Образователни технологии
EXCEL’S CALCULATION OF BASIC ASSETS AMORTISATION VALUES
https://doi.org/10.53656/math2021-5-4-exs
Резюме. For Excel’s calculation of basic (fixed) assets amortisation values, the investigated economic and mathematical foundation with required values and their relations were used. The investigated and introduced theory is adapted to Excel calculations of fixed assets amortisation based on today’s needs. All values for Excel’s calculations are sorted into input and output values, and input to main and nested calculations. Two methods for calculating fixed assets amortisation were introduced using Excel. The first method is based on a linear decreasing function, \(G(t)=G_{0}(1-p t)\), which presents the simple interest calculation of the reduced equities for equal periodic amortisation values. The second method is based on the exponential degrading function, \(G(t)=G_{0} q t\), which presents a complex interest calculation of the reduced equities for periodic amortisation amounts in a descending sequence. The continuity of the introduced functions results from the continuity of: the life of the fixed asset, periodic amortisation, accumulated amortisation and non-amortized amount (residual value) of the fixed asset. It is particularly important to introduce dates with the exact time, for the beginning and the end of each amortisation period of the fixed asset. The theory for Excel’s calculation of the fixed asset output values for an arbitrary (planned or unplanned) term has also been explored and introduced. Such calculations relate mainly to terms of alienation, permanent damage, permanent loss of the process function of a fixed asset and periodic accounting reporting.

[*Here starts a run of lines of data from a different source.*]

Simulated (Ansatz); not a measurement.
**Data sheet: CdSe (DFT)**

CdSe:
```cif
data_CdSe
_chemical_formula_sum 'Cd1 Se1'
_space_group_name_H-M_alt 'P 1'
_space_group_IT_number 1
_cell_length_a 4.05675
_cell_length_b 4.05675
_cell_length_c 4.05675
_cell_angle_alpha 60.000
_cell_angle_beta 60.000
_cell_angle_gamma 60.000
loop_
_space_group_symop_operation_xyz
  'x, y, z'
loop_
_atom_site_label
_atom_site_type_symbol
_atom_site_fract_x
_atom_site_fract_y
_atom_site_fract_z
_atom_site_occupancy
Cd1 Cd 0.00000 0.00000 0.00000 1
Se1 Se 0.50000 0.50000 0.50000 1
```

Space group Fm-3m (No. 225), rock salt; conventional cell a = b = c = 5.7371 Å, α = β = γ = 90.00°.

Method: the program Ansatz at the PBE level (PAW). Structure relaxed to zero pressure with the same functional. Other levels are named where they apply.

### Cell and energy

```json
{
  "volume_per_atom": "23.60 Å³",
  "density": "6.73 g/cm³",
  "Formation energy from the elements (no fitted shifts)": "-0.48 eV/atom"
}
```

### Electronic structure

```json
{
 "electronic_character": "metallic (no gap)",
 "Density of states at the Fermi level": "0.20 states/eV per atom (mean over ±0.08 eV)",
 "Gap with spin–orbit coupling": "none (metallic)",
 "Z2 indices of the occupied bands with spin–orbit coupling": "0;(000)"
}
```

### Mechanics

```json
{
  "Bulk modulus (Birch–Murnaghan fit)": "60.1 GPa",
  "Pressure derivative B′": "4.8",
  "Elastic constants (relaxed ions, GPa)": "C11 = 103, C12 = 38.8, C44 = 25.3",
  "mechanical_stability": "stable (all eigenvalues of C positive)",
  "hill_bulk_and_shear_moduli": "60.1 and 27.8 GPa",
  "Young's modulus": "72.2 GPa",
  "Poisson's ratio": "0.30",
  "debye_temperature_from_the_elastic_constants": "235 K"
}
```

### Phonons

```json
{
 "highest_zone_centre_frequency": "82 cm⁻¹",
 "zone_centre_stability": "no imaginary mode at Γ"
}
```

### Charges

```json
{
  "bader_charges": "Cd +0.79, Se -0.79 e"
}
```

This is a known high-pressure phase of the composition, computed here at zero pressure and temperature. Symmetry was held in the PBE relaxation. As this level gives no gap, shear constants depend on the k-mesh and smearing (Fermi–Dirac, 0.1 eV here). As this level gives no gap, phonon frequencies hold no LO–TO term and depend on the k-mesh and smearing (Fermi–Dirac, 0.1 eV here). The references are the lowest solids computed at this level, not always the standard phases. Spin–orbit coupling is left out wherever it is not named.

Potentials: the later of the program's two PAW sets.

Ключови думи: asset; values; amortisation
Introductions
The aim of this paper is to introduce the researched economic, mathematical and Excel basis for calculating the amortization of fixed assets of a work process in accordance with International Accounting Standards (IAS). In the general theoretical part of the paper there are definitions of the basic concepts.
A fixed asset is tangible or intangible assets of work process that are not intended for the market. Examples of tangible assets are: buildings, ships with a carrying capacity of over 1000 GRT \({ }^{1)}\), motor vehicles, various equipment and machinery, etc. Intangible assets include: investments in research and development, patents, licenses, copyrights, work promotions, goodwill, etc. The book value of a fixed asset is the purchase value increased by costs until the date of its introduction into the work process.
Depreciation of a fixed asset is the gradual loss of its use value in the predicted time interval due to its wear, stagnation or obsolescence. Thus, the amortization of a fixed asset depends on: the intensity of its consumption, the passage of time and technological progress. International Accounting Standards prescribe annual amortization rates by fixed asset category.
For some fixed assets, the annual amortization rates for 2018 have the prescribed amounts:
(1) Buildings and vessels with a carrying capacity exceeding 1 000 GRT, \(5 \%=0.05\)
(2) Basic and passenger cars, \(20 \%=0.2\)
(3) Intangible assets, vehicles, mechanization equipment, etc., \(25 \%=0.25\)
(4) Computers and computer equipment, software and computer networks, \(50 \%=0.5\)
They are prescribed; annual, semi-annual, quarterly, monthly, weekly and daily time intervals, i.e. periods expressed in days, hours, minutes and seconds, depending on the type of fixed asset and its shelf life. The known regular relations between the stated time intervals are: 1 year \(=365\) days, 1 half-year \(=182.5\) days \(=182\) days and 12 hours, 1 quarter \(=91.25\) days \(=91\) days and 6 hours, 1 month \(=30.41\) ( 6) days \(=30\) days and 10 hours. Some term (T) of the time interval has a date and time expressed in hours minutes and seconds, or in Excel form, \(\mathrm{T}=\mathrm{dd} . \mathrm{mm} . \mathrm{yyyy}\) \(\mathrm{hh}: \mathrm{mm}: \mathrm{ss}\). The length of the fixed asset’s useful life is determined by the number of amortization periods from the date of introduction into the work process. The number of amortization periods of a fixed asset depends on the periodic amortization rate. Among other things, IASs prescribe 1 year as the shortest useful life and the lowest carrying amount of a fixed asset expressed in US dollars. Based on IAS, the amortization rate of a fixed asset is inversely proportional to its useful life. To extend the useful life of a fixed asset, it is allowed to reduce its amortization rate. To shorten the useful life of a fixed asset, it is allowed to increase its amortization rate to twice its amount.
1. Old methods of calculating the amount of depreciation of fixed assets
There are mainly two methods of calculating the amortization of fixed assets, known as: (1) Linear method and (2) Functional method.
According to the Linear Method, the calculation of amortization is mostly annual, with equal annual amounts of amortization over the life of the fixed asset. In this case, the basis for calculating amortization is the carrying amount of the fixed asset for all amortization periods. For some fixed assets, periodic residual values of the fixed asset are used as the basis for calculating amortization.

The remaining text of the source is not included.